Membership in large interest groups, parties, or federations [36]: As in any democratic system, this OSCP is also present at EU level. However, most of the lobbies active in Brussels are head federations of national organisations and, hence, without individual membership. Therefore and because of the specific features of the EU system (centralisation, geographical remoteness), this opportunity structure is dominated by professionals and it is an even more mediated (indirect) OSCP for the 'credit card member' as in the national context. In particular, there is no European party system, that is, the political groups active at the European level do not act independently from the national levels and there is no individual membership of citizens either (see Gaffney 1996).


7

Proceedings before the ECJ [12]: Proceedings before the ECJ can be interpreted as a Euro-OSCP because the Court's function is that of a constitutional court of the Union: It ensures lawful interpretation and application of the Treaty provisions. Forcing the Union institutions or a Member state to change their policy by means of the Court's declaration that the measure originally adopted is unlawful under that EU constitution, could be seen as an act of political participation. Indeed, there are many examples where actions raised by ordinary citizens (not only by commercial enterprises) had a direct impact on Member states' and Community policies. There are three different types of proceedings which can be used by ordinary citizens in order to encourage ECJ decisions under the EC Treaty. However, these provisions constitute considerable problems of access. Article 173 ECT on annulment of Community acts, on the one hand, seems to be a powerful tool, but the conditions of active legitimation ('right of standing') are not very workable: there are only a few cases where a legislative act directly affects the individual in a manner sufficient to allow direct access to the ECJ (cf. Everson 1996). On the other hand, Article 175 on failure to act has only a very limited area of application in political terms since, in general, citizens trying to participate in EU politics do not wish to get a specific decision addressed to them but, e.g. a legislative act to be adopted – which falls outside the scope of Article 175. As far as the preliminary ruling procedure (Article 177) is concerned, all depends on the goodwill of the national judge, because a court which does not decide in last instance is not even theoretically obliged to refer a question of Community law to the ECJ. Furthermore, this indirect OSCP is rather expensive and time-consuming.

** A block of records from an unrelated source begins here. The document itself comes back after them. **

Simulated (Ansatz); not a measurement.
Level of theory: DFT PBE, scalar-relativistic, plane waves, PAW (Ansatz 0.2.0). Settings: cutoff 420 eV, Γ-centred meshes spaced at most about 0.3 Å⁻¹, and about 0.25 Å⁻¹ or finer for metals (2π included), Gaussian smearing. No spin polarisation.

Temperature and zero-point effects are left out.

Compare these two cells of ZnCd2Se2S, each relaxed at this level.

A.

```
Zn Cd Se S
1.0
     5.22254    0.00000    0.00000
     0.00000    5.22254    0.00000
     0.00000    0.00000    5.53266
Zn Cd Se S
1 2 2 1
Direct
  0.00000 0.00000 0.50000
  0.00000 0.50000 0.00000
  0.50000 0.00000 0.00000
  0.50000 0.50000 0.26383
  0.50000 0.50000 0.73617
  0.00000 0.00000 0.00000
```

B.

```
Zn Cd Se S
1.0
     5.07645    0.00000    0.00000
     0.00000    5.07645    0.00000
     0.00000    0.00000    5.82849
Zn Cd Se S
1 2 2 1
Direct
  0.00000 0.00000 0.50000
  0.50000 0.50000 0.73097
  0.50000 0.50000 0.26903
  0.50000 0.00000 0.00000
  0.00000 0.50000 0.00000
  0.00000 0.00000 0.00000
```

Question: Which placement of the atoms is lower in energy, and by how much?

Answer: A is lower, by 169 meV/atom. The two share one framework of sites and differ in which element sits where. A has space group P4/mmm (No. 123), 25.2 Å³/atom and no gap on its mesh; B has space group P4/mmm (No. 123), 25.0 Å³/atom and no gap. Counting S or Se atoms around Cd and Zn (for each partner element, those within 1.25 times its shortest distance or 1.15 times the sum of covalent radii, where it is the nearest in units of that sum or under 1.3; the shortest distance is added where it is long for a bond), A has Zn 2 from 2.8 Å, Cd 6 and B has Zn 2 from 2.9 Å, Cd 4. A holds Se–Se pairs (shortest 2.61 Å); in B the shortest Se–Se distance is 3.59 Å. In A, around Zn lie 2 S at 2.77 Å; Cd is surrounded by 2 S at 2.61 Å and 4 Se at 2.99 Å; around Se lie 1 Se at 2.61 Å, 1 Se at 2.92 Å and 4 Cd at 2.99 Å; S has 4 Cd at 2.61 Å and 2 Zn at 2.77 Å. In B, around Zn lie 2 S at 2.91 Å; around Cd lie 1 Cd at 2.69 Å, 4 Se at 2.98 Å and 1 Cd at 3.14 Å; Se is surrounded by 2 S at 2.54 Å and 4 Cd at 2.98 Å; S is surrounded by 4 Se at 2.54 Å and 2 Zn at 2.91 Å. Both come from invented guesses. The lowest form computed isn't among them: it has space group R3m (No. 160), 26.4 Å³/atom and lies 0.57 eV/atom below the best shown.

Protest in the European context [22]: There have been some examples of Euro-level protest actions (Tarrow 1995). However, protest is a rather exceptional form of 'participating' in EU politics. The main reasons seem to be the difficulty to organise it on a European scale, and the fact that protest at the national level has only very limited and indirect influence at the EU level. Furthermore, a policy's origin at the EU level is often simply not known by the wider public. This makes it particularly difficult for political entrepreneurs to mobilise a substantial part of the population for protest against the EC in general and against specific decisions in particular (Opp 1994: 393). Even if the organisers are successful to some extent, protest at the EU level indeed matters only if a series of additional conditions are fulfilled. For example, if a protest movement wants to prevent a specific decision, it may be helpful if there is a unanimity requirement for the Council. However, it is only realistic that a specific government blocks a measure if a significant proportion of protesters come from there, and if no other 'national interests' are at stake. By contrast, in case that citizens want to push through a specific policy at the European level, they have in many cases to convince each and every single Council member. In a nutshell, there are several structural obstacles for a widespread use of this indirect Euro-OSCP. However, Tarrow (1995) predicts a rich and turbulent future for social movements at the national level with regard to European issues.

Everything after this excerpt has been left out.